An ALS system working with a bypass valve which feeds air directly to the exhaust system can be made more refined than the system described above. Some of the earliest systems of this type were used by Ferrari in F1. Another well-known application of this type of anti-lag system was in the WRC version of the 1995 Mitsubishi Lancer Evolution III and Toyota Celica GT-Four (ST-205). Brass tubes fed air from the turbocharger's Compressor Bypass Valve (CBV) to each of the exhaust manifold tracts, in order to provide the necessary air for the combustion of the fuel. The system was controlled by two pressure valves, operated by the ECU. Besides the racing version, the hardware of the anti-lag system was also installed in the 2500 "Group A homologation base WRC method car" street legal Celica GT-Fours. However, in these cars the system was disabled and inactive. The tubes and valves were only present for homologation reasons. On the Mitsubishi Evolution later series (evo 4-9, JDM models only) the SAS (Secondary Air System) can be activated to provide Antilag.

Turbo and intercooler bypass (D-valve)

A method by which a large zero cracking pressure one-way check valve is inserted just prior to the throttle body, enabling air to bypass the turbo, intercooler, and piping during periods where there is negative air pressure at the throttle body inlet. This results in more air combusting, which means more air driving the turbine side of the turbo. As soon as positive pressure is reached in the intercooler hosing, the valve closes.

Sometimes referred to as the Dan Culkin valve.

When used in a MAF configuration, the D-valve should draw air through the MAF to maintain proper A/F ratios. This is not necessary in a speed-density configuration.

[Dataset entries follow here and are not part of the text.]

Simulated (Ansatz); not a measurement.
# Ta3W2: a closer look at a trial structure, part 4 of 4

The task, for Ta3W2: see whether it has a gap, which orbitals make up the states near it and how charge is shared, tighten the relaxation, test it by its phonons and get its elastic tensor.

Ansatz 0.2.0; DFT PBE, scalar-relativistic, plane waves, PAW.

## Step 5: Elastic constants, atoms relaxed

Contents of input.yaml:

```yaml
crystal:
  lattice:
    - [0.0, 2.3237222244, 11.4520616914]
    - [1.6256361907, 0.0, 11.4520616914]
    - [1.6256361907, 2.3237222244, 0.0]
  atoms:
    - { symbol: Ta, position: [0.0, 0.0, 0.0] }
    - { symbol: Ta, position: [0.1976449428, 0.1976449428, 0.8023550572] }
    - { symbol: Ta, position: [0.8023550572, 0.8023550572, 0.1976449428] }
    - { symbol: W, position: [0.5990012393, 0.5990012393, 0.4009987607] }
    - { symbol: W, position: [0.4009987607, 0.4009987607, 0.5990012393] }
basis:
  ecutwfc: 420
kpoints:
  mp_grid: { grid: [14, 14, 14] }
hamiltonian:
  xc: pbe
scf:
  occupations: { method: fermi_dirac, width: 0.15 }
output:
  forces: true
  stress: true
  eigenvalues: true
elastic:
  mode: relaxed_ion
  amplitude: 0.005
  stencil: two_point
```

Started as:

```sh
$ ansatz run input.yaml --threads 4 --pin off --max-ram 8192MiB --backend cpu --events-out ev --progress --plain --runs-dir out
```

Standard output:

Two Step Anti-lag/launch control

A method of anti-lag developed along the same technique previously mentioned, but designed only to allow reduction of turbo lag when a car is initially pulling away from a standing start. These systems can be integrated into the engine management or existing anti-lag system, or can be fitted as a standalone unit. The basic method of operation is to artificially lower the engine rev limiter to hold the engine at a speed where the turbo can produce usable boost, by altering the ignition. Because the ignition is alternately cut or retarded, there is similar noise and misfires associated with other anti-lag systems. Systems for Two Step launch designed to be fitted in addition to the existing engine management work by interrupting the crank position sensor signal, so that the engine develops a controlled misfire at a pre-determined RPM. The basic premise of the launch control system is to build positive boost pressure from a static engine, releasing full or increased power to the wheels when the car starts to move off. It is most commonly used in turbo-charged drag racing, primarily in the US and Japan, although most WRC cars utilise launch control to ensure that the cars can get off the line much more quickly.

Thanks for all the good info! I am time-limited right now, so can't respond at this time, but will get back to you all later tonight, late.

Gotta run for now.

Thanks again.

Bill

How about this: 3800 rpms with no boost, 3800 rpms with 5# of boost and 3800 rpms at 10# of boost....still think the brakes are seeing the same 3800 rpms???

Bill, the whole idea of a 2 step is so you can leave at WOT, but hold the RPM at a set point. The 2 step drops random cylinders and keeps the engine from revving any higher.

At WOT with no limiter the motor is just going to try and keep revving up and will overpower the brakes.

Case in point, last year I had Mike Jeffrey's 3500 stall PTC converter in my red car. With no 2 step I could hold it on the line at about 2600 or so. With a 2 step I could hold it at 3400. 10" drum brakes all 4 corners, NA motor.

Yes, with a 2 step and turbo you will probably bang a couple times while the tree comes down. Watch video of the X275 cars and such. They really raise hell on the limiter.

Bill, you can choose to believe what I (and others here) say or not, but I can guarantee that you will never hold a boosted car on the line at WOT without a limiter of some type.

I can't and won't argue that point with you, because I believe you're probably right on that score. I will probably try SOMETHING, though, hard-headed (and, poor) as I am...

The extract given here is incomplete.